By Chandani Kirinde
It is not unusual for any govt with a two-third majority in Parliament, to trespass on Constitutional provisions meant to safeguard the Fundamental Rights (FR) of the people and keep the Legislature in check. On Thursday (21), in Parliament, there was a classic example of this when the ‘Yahapalana’ Govt. decided that “might is right”, and used its large majority in Parliament to push through an Amendment to the Provincial Councils (PC) Elections Act, which helps it postpone elections to several PCs.
This was two days after the Supreme Court, in a majority decision, shot down the 20th Amendment to the Constitution, which the Govt had set for debate on Wednesday. The Amendment would have helped extend the term of at least three PCs, the five-year term of which are set to lapse within the next two weeks, and also helped curtail the terms of the six other PCs, the terms of which end in 2018 and 2019.

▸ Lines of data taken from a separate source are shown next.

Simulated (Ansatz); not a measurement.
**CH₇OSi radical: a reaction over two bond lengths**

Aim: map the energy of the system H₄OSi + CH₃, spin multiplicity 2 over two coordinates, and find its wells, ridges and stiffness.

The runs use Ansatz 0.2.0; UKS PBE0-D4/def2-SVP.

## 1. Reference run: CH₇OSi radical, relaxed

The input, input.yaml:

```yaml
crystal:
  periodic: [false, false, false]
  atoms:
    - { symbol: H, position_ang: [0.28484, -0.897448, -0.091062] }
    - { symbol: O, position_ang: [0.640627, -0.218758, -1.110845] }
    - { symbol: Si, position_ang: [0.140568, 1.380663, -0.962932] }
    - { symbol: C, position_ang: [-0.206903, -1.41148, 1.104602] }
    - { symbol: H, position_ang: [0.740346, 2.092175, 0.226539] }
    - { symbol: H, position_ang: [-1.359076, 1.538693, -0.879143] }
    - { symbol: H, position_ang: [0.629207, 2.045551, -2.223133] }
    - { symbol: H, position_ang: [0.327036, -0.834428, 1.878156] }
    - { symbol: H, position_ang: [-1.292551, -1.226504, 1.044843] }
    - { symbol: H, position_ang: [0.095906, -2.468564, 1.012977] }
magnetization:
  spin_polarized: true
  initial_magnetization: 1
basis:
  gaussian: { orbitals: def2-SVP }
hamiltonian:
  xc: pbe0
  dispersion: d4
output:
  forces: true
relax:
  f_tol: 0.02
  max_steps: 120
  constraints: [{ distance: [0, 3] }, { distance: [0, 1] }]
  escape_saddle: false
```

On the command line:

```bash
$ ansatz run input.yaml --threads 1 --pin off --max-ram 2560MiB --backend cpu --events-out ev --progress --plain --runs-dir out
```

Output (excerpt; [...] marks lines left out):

The SC, by a 2-1 ruling said, “Advancing the election date will not violate the Constitution, as it will not deprive the voter of his franchise, as he will be able to exercise his vote in advance or, before the expiry of the date. On the other hand, the delay in exercising the franchise will affect the FR of the voters.”
Hence, the Govt decision to push through the PC Elections Amendment Bill, in spite of the SC determining that the voters’ FR would be affected by delaying the franchise, does not look good, despite its effects to justify the move, by saying the decision to postpone the polls is to get the new electoral system in place, as well as hold elections to all PCs on one day.
During the debate on the Bill, Prime Minister Ranil Wickremesinghe assured the House that the elections to both local authorities and the PCs would be held by March 30, next year. “It was our intention to hold elections on a single date for all PCs. Yet, we had to change that decision following a ruling by the SC, but we will hold elections as soon as possible,” he said.
While the Govt managed the two-third majority, which the Attorney General (AG) had decided some clauses of the Bill needed to get Parliamentary approval, members of the Joint Opposition (JO) group argued that the Bill could not be taken up for debate unless it was referred to the PCs for their approval. However, Speaker Karu Jayasuriya announced that the AG had informed him that the Bill does not need such referral to the PCs, and it was amidst strong protests from JO MPs that the Bill was passed.
In this instance, the argument by the JO was legitimate, as the Bill before the House was to make it mandatory for political parties to field at least 30% female candidates to contest in PC polls, while the provision to delay the polls came by way of amendments to this Bill. While the 19th Amendment to the Constitution did away with the provision which allowed for the introduction of “Urgent Bills” to the House, thus allowing the public to challenge all Bills tabled in the House for their Constitutionality before the SC, introducing far reaching amendments after this process has been exhausted, takes away from the spirit with which the provisions were put in place. The Inland Revenue Act which was approved by Parliament earlier this month, saw the introduction of nearly 200 amendments to it during the Committee Stage debate of the Bill. This was after the SC had given its go ahead to the Bill that had been tabled in the House with a few alternations, but the one that was passed by Parliament finally, was heavily altered and not seen by the SC.
The same was the case with the PC Elections (Amendment) Bill where there were significant changes to the Bill that was tabled in the House, from the one that was approved by the House on Wednesday. In a country where there is no provision for the judicial review of legislation, a thorough scrutiny of Bills is essential, prior to their approval by the House. Once the die is cast, the people of this country are bound by that law, until and unless Parliament decides it wants the law repealed, replaced or amended.
While the PC Election is a done deed by now, the ‘Yahapalana’ Govt will have to face its first electoral tests since August 2015 General Election within the early half of next year. While in comparison to the manner in which the former regime perverted the entire legislative process to fulfill personal agendas, such as by way of the 18th Amendment to the Constitution, this Govt, no doubt, looks better but, trying to bypass Constitutional safeguards that ensure the FR of the people will not go down well for it.
After all it was public frustration with the abuse of power by the regime of former President Mahinda Rajapaksa that made people vote him out of office. If the ‘Yahapalana’ Govt decides to take the same route, come election time, it would be “yesterday once more”.